UTD on all shots; likes other dogs, cats and kids, may or may not be house trained. Ooooh; that one might just sink the deal right? Many second hand dogs are not house trained, there are several reasons why they may not be house trained yet.
1. The first owners never bothered to train the dog.
2. The dog lived in a cage, they just eliminated in their cage.
3. Some dogs regress when they are placed into a new home.
4. Often dominant dogs mark new areas, they may have been house trained in their first home but now everything needs marking.
So whatever the reason is that the dog you are interested in is not house trained, there is good news. House training is not one of the difficult issues. Some catch on quicker than others but most can be trained up with some serious structure, consistency, patience, praise and reward.

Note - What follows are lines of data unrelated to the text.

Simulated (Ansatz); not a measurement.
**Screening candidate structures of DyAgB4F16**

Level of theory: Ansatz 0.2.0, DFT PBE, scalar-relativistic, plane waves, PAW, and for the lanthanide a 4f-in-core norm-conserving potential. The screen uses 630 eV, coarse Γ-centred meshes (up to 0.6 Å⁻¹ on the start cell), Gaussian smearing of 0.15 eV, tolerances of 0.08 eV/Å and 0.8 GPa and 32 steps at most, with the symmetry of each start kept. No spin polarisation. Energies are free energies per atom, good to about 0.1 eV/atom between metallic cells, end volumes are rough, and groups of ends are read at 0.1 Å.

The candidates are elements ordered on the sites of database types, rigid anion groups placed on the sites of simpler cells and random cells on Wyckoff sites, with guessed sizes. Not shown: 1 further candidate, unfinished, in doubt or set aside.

First line of defense is supervision, I'm a supervision nut. If you don't have your eyes on your dog, how do you know what they are doing? And how can you educate them if you don't know where and what they are doing? You can't, bottom line. So basically you are going back to kindergarten, you have to start back at the very beginning. Even if you have acquired an adult dog you must consider the fact that they do not know that they should not eliminate in your house.
So, this means that you must supervise your dog at all times. If you do not have your eyes on your dog then they need to be in an expen, crate, small room where they will not pee or poop or leashed to you as you move about. The important thing to get started is lowering the chance of an accident in the from the get go. The more positive reinforcement you get under your belt before you have to deliver a negative the better. You are going to go back to treating your dog for going outside, it is a huge deal if they go outside, that is one less stain on the carpet. Make sure that they get the treat as soon as they are done, don't wait to come in the house to treat them. You go out and wait until they finish.
With all of this supervision you will see if they are going to go in the house; when they do let natural reaction lead the way. We naturally yell NOOOOOOOOOOO when we see a dog peeing or pooping on the floor, keep it short and intense. You deliver the message and then stop, calmly take the dog outside and wait for them to finish out there. No grudges, no prolong nagging, an initial AHHHH and that's it. You do not want to scare your dog but you do want get your message across, it is not acceptable to go to the bathroom in the house. With many repetitive treat deliveries for going outside the house training will be well under way. But you must keep it up, do not think you are out of the woods too soon. Best to keep treating for going outside, it's much preferable over cleaning the carpet, no?
If you fail in supervising and your dog goes in the house; smack yourself in the head, you failed. Calmly put your dog outside and clean up the mess. Every time you don't supervise, you miss your chance to educate, you failed not your dog.